The normalization of combined security-welfare spending packages creates a moral hazard where citizens begin to welcome geopolitical crises as opportunities for fiscal transfers.
It starts pragmatically: wartime supplementary budgets paired with direct citizen payments to offset economic disruption. But the pairing becomes a template. Every geopolitical escalation triggers public expectation of a combined package — defense spending plus cash in hand. Politicians discover that crises are the only politically painless way to distribute large-scale fiscal transfers, and citizens learn that tension on the border correlates with money in their accounts. A perverse incentive structure calcifies: hawks want crises for defense budgets, populists want crises for welfare payouts, and ordinary citizens lose the instinct to demand de-escalation. The national security apparatus and the welfare state fuse into a single mechanism that requires perpetual threat to function.
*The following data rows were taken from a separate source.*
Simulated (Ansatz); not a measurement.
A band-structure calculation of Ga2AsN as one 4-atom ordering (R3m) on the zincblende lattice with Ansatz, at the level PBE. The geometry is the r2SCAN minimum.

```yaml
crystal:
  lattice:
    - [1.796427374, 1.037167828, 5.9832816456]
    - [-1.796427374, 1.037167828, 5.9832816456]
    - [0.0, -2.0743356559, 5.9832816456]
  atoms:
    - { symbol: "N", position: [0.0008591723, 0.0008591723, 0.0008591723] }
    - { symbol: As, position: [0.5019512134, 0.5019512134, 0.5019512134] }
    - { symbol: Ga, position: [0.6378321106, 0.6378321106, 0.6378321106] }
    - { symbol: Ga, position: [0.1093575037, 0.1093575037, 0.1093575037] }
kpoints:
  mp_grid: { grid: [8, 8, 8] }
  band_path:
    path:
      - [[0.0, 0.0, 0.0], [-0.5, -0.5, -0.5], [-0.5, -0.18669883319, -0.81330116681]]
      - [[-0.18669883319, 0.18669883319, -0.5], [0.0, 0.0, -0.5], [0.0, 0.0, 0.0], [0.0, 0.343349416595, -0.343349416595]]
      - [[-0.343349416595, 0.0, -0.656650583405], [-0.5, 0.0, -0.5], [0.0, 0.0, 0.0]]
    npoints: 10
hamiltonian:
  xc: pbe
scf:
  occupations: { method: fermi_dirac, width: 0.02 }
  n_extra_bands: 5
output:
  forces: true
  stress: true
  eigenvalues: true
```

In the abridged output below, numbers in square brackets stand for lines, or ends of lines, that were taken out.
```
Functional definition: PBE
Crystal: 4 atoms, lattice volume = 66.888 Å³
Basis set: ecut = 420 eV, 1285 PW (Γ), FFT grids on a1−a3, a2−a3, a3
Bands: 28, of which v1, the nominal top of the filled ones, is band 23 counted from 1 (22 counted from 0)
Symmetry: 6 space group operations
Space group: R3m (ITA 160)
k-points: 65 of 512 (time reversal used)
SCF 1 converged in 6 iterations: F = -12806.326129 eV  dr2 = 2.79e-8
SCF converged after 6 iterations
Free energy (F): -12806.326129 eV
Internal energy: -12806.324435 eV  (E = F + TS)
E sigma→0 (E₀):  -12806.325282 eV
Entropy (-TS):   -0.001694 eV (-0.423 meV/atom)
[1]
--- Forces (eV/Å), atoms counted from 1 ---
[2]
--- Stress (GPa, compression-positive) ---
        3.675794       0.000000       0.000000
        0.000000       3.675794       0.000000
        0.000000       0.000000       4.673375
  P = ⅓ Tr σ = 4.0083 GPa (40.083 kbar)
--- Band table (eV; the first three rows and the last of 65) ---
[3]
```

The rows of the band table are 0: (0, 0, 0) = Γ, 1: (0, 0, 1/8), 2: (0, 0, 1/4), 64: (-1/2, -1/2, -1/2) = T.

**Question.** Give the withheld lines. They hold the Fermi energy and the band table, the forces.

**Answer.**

It is March 2029 in Sejong City, South Korea. A 28-year-old delivery driver checks his banking app during a break. The third security supplementary budget of the year has just been approved, and 400,000 won has landed in his account. His group chat explodes with celebration emojis. He knows he should feel uneasy about the missile tests that triggered the payment, but rent is due Friday and his sister's tuition bill arrived yesterday. He screenshots his balance, posts it to his story, and gets back on his scooter.
This dynamic may be self-correcting. If crisis-linked spending becomes routine, bond markets will punish it through rising yields, forcing governments to choose between fiscal discipline and political popularity. Moreover, citizens are not passive recipients of incentive structures — civic education, investigative journalism, and generational shifts in political awareness could break the cycle. Countries with strong fiscal rules and independent central banks may prove immune to the moral hazard entirely.